2.2 Constructing an MMC from Uniform random variates

Since the copula is a $D$ -dimensional CDF with Uniform marginals, we discuss a method to generate an MMC from a Gaussian copula in this section. This will be relevant to our method of estimating the copula parameters.

Let us first review a method to generate a univariate Markov chain; Serfozo (2009) describes how to construct a Markov chain from a Uniform variable. Suppose that the desired Markov chain has the initial distribution vector $\boldsymbol{\alpha}$ and the transition probability matrix ${\bf\Pi}$ . Let $h(u)$ and $f(j,u)$ be functions transforming continuous values into categorical values $\mathcal{J}=\{1,2,\ldots,J\}$ . They are given by

h(u)=j\text{ if }u\in I_{j}\text{ for some }j\in\mathcal{J},

(9)

where $I_{1}=\left[0,\alpha_{1}\right)$ and $I_{j}=\left[\sum^{j-1}_{l=1}\alpha_{l},\sum^{j}_{l=1}\alpha_{l}\right)$ for any $j>1$ , and

f(i,u)=j\text{ if }u\in I_{ij}\text{ for some }j\in\mathcal{J},

(10)

where $I_{i1}=\left[0,\pi_{i1}\right)$ and $I_{i,j}=\left[\sum^{j-1}_{l=1}\pi_{il},\sum^{j}_{l=1}\pi_{il}\right)$ for any $j>1$ .

Let ${\bf U}=(U_{1},U_{2},\ldots,U_{n})$ be a vector of independent random variables where $U_{t}$ has an uniform distribution on $[0,1]$ . We will denote $h(U_{1})$ as $Z_{1}$ and $f(Z_{t-1},U_{t})$ as $Z_{t}$ for any $t>1$ . Serfozo (2009) showed that $(Z_{1},Z_{2},\ldots,Z_{n})$ is a Markov chain with the initial distribution $\boldsymbol{\alpha}$ and the transition probability matrix ${\bf\Pi}$ . Ji (2019) modified this method in order to generate correlated Markov chains. In a univariate Markov chain, the random value at $t$ ^th time point, $Z_{t}$ , is generated from a single random variable $U_{t}$ . To create an MMC with $D$ Markov chains, we need a vector of possibly correlated random variables $(U_{1,t},\ldots,U_{D,t})$ at each time point $t$ . Therefore, we will use a $D$ -dimensional Normal distribution to generate correlated random values. Suppose that an MMC has a length of $n$ with $D$ sequences. Let the stationary distribution and the transition probability matrix of the $d$ ^th sequence be $\boldsymbol{\eta}_{d}$ and ${\bf\Pi}_{d}$ respectively. We use the inverse transform method to create Uniform variables from Normal variables (Rizzo, 2019). For the $t$ ^th time step, $1\leq t\leq n$ , let ${\bf W}_{t}=(W_{1,t},\ldots,W_{D,t})$ and ${\bf W}_{t}\overset{\text{i.i.d}}{\sim}\text{MVN}(\boldsymbol{0},{\Sigma})$ where ${\Sigma}$ is a correlation matrix. For each $d=1,\ldots,D$ and $t=1,\ldots,n$ , a Uniform random variable is created using the inverse transform method, namely $U_{d,t}=\Phi(W_{d,t})$ . Each $U_{d,t}$ is thus uniformly distributed on $[0,1]$ . The correlations among $U_{1,t},\ldots,U_{D,t}$ stem from the correlations among $W_{1,t},\ldots,W_{D,t}$ .

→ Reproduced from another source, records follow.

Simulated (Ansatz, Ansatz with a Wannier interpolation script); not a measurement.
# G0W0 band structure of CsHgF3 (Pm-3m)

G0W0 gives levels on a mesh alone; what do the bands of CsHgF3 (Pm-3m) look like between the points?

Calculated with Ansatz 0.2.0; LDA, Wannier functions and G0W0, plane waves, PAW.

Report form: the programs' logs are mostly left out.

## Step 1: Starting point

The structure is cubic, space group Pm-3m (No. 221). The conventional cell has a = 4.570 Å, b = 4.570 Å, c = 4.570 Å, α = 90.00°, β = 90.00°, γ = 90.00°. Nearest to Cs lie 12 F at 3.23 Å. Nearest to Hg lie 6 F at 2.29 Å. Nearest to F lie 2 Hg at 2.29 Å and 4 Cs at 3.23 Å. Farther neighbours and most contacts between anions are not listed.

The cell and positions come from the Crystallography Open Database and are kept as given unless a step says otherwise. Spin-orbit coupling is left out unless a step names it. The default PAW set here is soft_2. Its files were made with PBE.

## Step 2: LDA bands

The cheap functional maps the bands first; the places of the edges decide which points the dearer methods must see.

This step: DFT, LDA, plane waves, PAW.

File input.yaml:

Now let us apply (9) and (10) to $U_{d,t}$ . A random variable $Z_{d,t}$ is created for each $(d,t)$ pair where $Z_{d,1}=h(U_{d,1})$ and $Z_{d,t}=f(Z_{d,t-1},U_{d,t})$ . Thus, we have an MMC $\{{\bf Z}_{1},\ldots,{\bf Z}_{n}\}$ where ${\bf Z}_{t}=(Z_{1,t},Z_{2,t},\ldots,Z_{D,t})$ and $\{Z_{d,1},Z_{d,2},\ldots,Z_{d,n}\}$ is a Markov chain marginally. In addition, $Z_{1,t},\ldots,Z_{D,t}$ are correlated at the $t$ ^th time step. The functions in (9) and (10) are collectively referred to as $g(\cdot)$ going forward, and describes the overall process of transforming marginally Uniform random vectors into an MMC.

2.3 Two-stage parameter estimation for the LHMM

The construction of a copula for the state processes requires knowledge of the states that give rise to the data. This is usually obtained as the most likely sequence of states using the Viterbi Algorithm (Viterbi, 1967). The Viterbi Algorithm is applied after the model parameters have been estimated - this means that we need to resort to a two-stage estimation process. In the first stage, the parameters for each sector’s HMMs are estimated independently using the B-W algorithm. The Viterbi Algorithm then provides us the most likely sequence of states to have generated the data, which is used to estimate the copula correlation matrix $\Sigma$ . Afterwards, the marginal parameters can be re-estimated conditioned on the correlation structure.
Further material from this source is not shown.